Labor markets were primarily steady since the last report was released in late July, with scattered shortages and upward wage pressure observed in several districts, especially for workers with specialized skills.

"Widespread increases in the prices of energy and certain other commodities persisted since the last report, though most of these increases do not appear to have passed through to finished consumer goods," the Fed said.

Manufacturing activity generally expanded in all 12 districts. The pace of manufacturing slowed in New York, Richmond and Kansas City, and it rose in the Philadelphia and Chicago districts. Further, drought and near-drought conditions persisted throughout much of the country.
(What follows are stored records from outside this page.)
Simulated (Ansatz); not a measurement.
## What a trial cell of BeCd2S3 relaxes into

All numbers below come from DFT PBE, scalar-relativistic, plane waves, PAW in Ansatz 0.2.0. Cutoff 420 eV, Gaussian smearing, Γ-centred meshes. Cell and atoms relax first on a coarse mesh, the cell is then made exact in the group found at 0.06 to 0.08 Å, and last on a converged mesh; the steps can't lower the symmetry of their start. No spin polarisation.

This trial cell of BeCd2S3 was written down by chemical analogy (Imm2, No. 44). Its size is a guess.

Reports of sustained increases in the cost of metals, energy and petroleum products, and other raw materials remained widespread, although rising energy costs appeared to moderate in the San Francisco district.

The beige book was prepared at the Federal Reserve Bank of New York and is based on information collected on or before Aug. 28. The document summarizes comments from Fed contacts like businesses, economists and market experts, and it isn't intended to serve as a commentary on the views of policymakers.

However, the report does provide guidance for some of the issues the Fed will be discussing later this month when it meets to decide on what to do about rates. Last month, the Fed kept its fed funds target at 5.25%, the first time in more than two years it had met without lifting rates.

Economic data released since the August meeting have been mixed, with some reports suggesting the economy isn't overheating and others indicating inflationary pressures are persisting in certain areas.